Nightmares and reality begin to blur as Nat, a talented fashion designer, is stalked by the figure of the Sandman, a character from her childhood mysteriously connected to her parent’s death… A show with a powerful message about the state of the world for young people today, and which sticks up its middle-finger to those who’s ever said that anyone has to suffer for their art.
Created in partnership with the BRIT School’s Andrew Lloyd Webber Foundation Bridge Company, The Sandman is a brand new musical thriller written by Harry Blake and directed by Jennifer Fletcher, loosely based on the short story by E. T. A. Hoffmann. The company offers recent graduates the skills and experience to transition into the theatre industry, in works exploring issues at the centre of young people’s lives: sex, mental health, trauma and fierce fashion.
This show is about giving the performers the chance to shine, and shine they really did. Convincing, engaging and committed performances from them all. Yes it wasn’t flawless vocally, but entirely forgivable because every note was imbued with feeling. The ensemble showed that they truly could deliver something spectacular in their final, moving, close harmony number, The Lord is my Shepherd.

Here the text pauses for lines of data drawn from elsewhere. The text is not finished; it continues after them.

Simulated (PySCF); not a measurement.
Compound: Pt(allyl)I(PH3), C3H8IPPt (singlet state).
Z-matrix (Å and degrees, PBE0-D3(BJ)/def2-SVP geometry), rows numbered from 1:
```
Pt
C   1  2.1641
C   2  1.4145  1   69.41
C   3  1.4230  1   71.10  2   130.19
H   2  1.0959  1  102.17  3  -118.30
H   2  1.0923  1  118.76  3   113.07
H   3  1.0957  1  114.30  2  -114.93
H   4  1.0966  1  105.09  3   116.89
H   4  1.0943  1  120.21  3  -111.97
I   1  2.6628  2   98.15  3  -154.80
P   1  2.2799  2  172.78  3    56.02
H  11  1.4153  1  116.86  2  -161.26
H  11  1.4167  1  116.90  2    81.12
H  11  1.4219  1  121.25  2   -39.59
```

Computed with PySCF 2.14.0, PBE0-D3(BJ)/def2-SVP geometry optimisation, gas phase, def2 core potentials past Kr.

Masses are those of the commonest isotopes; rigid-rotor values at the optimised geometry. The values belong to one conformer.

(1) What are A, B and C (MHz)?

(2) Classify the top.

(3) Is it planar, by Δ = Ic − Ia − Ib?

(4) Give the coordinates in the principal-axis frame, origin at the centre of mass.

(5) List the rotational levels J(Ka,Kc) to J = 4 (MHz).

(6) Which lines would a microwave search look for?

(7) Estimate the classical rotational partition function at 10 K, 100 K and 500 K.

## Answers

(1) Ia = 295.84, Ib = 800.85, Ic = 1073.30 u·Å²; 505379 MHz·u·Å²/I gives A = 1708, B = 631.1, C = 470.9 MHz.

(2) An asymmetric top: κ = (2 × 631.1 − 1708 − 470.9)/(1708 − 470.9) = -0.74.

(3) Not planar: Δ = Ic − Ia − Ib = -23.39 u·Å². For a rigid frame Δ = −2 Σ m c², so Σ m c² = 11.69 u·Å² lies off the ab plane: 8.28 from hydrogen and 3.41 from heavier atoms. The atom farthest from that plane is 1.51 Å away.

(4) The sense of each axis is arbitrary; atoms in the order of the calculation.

This quality of production was heightened by the other talented creatives involved. Designer Naomi Kuyck-Cohen and Lighting Designer Ben Pickersgill have created an atmospheric, flexible and gorgeous minimal set, with see-through walls offering an astounding variety of scenes in what’s really a quite an awkward theatre space. The choreography (from Jennifer Fletcher) was highly effective and ultimately fearless given the size of the cast relative to the size of the stage.
Going to see this is more than just the chance to see some young superstars in the making. It’s a great show, with a powerful message and some gripping acting performances (and a tap dance).